Eigenvalues and eigenvectors

Mon, Mar 03, 2025

Eigenvalues and eigenvectors

When we study a linear transformation \(T:\mathbb R^n \to \mathbb R^n\), there are often many invariant subspaces. We can simplify the transformation by studying how it acts on those smaller, invariant spaces.

Eigenvectors and their associated eigenvalues are the algebraic tools for formulating this process. Furthermore, there’s a very geometric way to view these concepts as well.

Application of these tools will come quickly as we move to Google page rank next time.

\[ \newcommand{\vect}[1]{\mathbf{#1}} \]

Basic definitions

Throughout this presentation \(T\) will denote a linear transformation mapping \(\mathbb R^n \to \mathbb R^n\). We’ll generally suppose that \(T\) has the matrix representation \[T(\vect{x}) = A\vect{x}.\]

We say that \(\vect{x}\) is an eigenvector of \(T\) with eigenvalue \(\lambda\) if \[T(\vect{x}) = A\vect{x} = \lambda \vect{x}.\]

Real eigenvalues

As we’ll see, there are good reasons to consider the possibilites that the scalar \(\lambda\) might be a real or a complex eigenvalue.

In the case where \(\lambda\) is real, the equation \[T(\vect{x}) = A\vect{x} = \lambda \vect{x}\] immediately implies that the one-dimensional subspace of \(\mathbb R^n\) spanned by \(\vect{x}\) \(\text{span}(\{\vect{x}\})\) is invariant under the action of \(T\).

The sign and magnitude of \(\lambda\) dictate the geometric properties of the transformation on that inv:

  • \(|\lambda|<1\) implies that \(T\) compresses \(\text{span}(\{\vect{x}\})\),
  • \(|\lambda|>1\) implies that \(T\) stretches out \(\text{span}(\{\vect{x}\})\),
  • \(\lambda<0\) implies that \(T\) reflects \(\text{span}(\{\vect{x}\})\).

Complex eigenvalues

When we say that \(\lambda\) is complex, we mean that \(\lambda\) has the form \[\lambda = a + b i,\] where \(a,b\in\mathbb R\) and is the imaginary unit satisfying \(i^2 = -1\).

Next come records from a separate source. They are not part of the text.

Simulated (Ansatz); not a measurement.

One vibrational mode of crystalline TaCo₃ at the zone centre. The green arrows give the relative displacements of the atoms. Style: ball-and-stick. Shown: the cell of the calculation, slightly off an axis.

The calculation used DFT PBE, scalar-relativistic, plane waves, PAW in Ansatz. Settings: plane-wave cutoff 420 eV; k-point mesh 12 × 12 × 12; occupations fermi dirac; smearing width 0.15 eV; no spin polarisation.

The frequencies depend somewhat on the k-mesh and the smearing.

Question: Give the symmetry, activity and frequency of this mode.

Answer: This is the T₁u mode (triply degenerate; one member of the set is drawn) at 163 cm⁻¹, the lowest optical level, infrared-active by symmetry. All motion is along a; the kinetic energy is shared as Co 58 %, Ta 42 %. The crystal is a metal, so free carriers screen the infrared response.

We’ll see how complex eigenvalues naturally arise from the computations involved in finding real eigenvalues. We’ll also see how there’s a natural interpretation of these things involving rotation in the vector space \(\mathbb R^n\).

Examples

We’re going to start with several examples in \(\mathbb R^2\)

Example 1

The action of \[M = \begin{bmatrix}2&0\\0&1/2\end{bmatrix}\] preserves the subspace of \(\mathbb R^2\) spanned by \([ 1,0 ]^T\) and the subspace spanned by \([ 0,1 ]^T\).

  • \([ 1,0 ]^T\) is an eigevector with eigenvalue \(2\) and
  • \([ 0,1 ]^T\) is an eigevector with eigenvalue \(1/2\).

Example 2

The action of \[M = \begin{bmatrix}1&1\\1/2&3/2\end{bmatrix}\] preserves the subspace of \(\mathbb R^2\) spanned by \([ 1,1 ]^T\) and the subspace spanned by \([ -2,1 ]^T\).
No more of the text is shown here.